The daytime performance is for area high school students. The evening
performance is for GC students and the public. In Fall 2000 the
plays were Twelfth Night and Othello. On October 9, 2001, the play
will be Comedy of Errors. The S.S.E. is a troupe of young professional
actors whose style of production is faithful to what we know about
play production in Shakespeare's day.
In October 2000 Nick Lindsay gave
the annual S. A. Yoder Memorial Lecture, sponsored by the English
Department. A native of Edisto Island, South Carolina, and the son
of famous American poet Vachel Lindsay, Nick was poet-in-residence
for the department since 1969 before retiring in 2000. At the time
of the lecture, Pinchpenny Press also released Magnificent Storm,
Lindsay's collected poems.
Janet Kauffman visited English classes
in November, bringing her creative flair to classes in Women in
Literature and Advanced Writing: Personal Essay. Kauffman is known
throughout the U.S. for her quirky, innovative short fiction, as
in Places in the World a Woman Could Walk. Her novel Collaborators
is about a bizarre mother-daughter relationship in Lancaster County,
Pennsylvania. Janet is a retired famrmer, environmental activist
and professor at Eastern Michigan University, Ypsilanti.

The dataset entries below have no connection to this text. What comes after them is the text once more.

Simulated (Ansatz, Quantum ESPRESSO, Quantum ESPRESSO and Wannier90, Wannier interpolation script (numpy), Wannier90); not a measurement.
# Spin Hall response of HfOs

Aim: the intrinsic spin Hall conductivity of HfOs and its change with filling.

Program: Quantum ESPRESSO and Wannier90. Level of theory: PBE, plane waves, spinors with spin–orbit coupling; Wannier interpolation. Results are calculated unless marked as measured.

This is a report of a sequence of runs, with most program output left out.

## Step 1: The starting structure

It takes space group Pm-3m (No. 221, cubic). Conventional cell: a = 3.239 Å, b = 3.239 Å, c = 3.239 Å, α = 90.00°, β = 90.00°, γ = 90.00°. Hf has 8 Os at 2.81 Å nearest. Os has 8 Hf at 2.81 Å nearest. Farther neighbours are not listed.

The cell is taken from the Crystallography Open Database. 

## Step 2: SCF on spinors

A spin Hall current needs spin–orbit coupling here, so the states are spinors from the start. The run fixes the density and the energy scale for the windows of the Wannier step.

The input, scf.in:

Julia Kasdorf, poet from Penn State
University, spoke to Mennonite Literature class in January about
her two books of poems, Sleeping Preacher and Eve's Striptease.
An alum of Goshen College and frequent visitor, Julia will teach
a one-week intensive course in poetry-writing during the first week
of Spring Semester in 2002. Pre-requisite: Any other college-level
course in creative writing.
Jean Janzen, of Fresno, California,
spoke in chapel in late March about her poems that are set to music
in The Hymnal. She also gave a public reading and met with Mennonite
Literature class, which was studying her work. Jean is the author
of two volumes published by Good Books: Snake in the Parsonage and
Tasting the Dust.
Jeff Gundy, of Bluffton College, accompanied
Jean and gave a joint reading of his own poems with her. Also an
alum of Goshen College, Jeff has most recently published Rhapsody
with Dark Matter, his third volume of poems. He is also well known
for his A Community of Memory, which was the first book published
in the creative nonfiction series by the University of Illinois
Press.
In May, Jack Ridl, of Hope College,
worked with students in Prof. Todd Davis' poetry-writing class and
gave a public reading of his poetry.